A kugel? you may have not heard of it, I hadn’t either until I came upon it day before yesterday on www.myrecipes.com .
Traditionally a kugel is made either with potatoes or noodles but this one uses matzo meal (you can substitute this with regular breadcrumbs – I used whole wheat ones that I made at home).
This dish kinda reminded me of a quiche, and it was very delicious and well accepted – the leftovers I used them the next day as filling in puff pastry (very clever if I may add).
Eggplant and green pepper kugel
- 1 large eggplant (about 2 pounds)
- 2 teaspoons vegetable oil
- 3 cups finely chopped onion
- 1 1/2 cups finely chopped green bell pepper
- 3 tablespoons pine nuts
- 1 1/2 teaspoons salt
- 1/2 teaspoon freshly ground black pepper
- 2 large eggs, lightly beaten
- 3/4 cup matzo meal
- Cooking spray
- 1 teaspoon paprika
- Preheat oven to 450°.
- Pierce eggplant several times with a fork; place on a foil-lined baking sheet. Bake at 450° for 20 minutes or until tender. Cool slightly; peel and chop. Place in a large bowl.

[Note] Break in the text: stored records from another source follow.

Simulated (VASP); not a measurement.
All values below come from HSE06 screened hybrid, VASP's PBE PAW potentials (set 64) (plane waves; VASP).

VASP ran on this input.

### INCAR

- Heat the oil in a large nonstick skillet over medium-high heat. Add onion, bell pepper, and nuts. Cook 6 minutes or until onion is tender. Add onion mixture, salt, black pepper, and eggs to eggplant; stir well to combine. Add matzo meal; toss gently to combine. Spoon mixture into an 11 x 7-inch baking dish coated with cooking spray. Sprinkle with paprika. Bake at 450° for 35 minutes or until pudding is thoroughly heated and golden brown.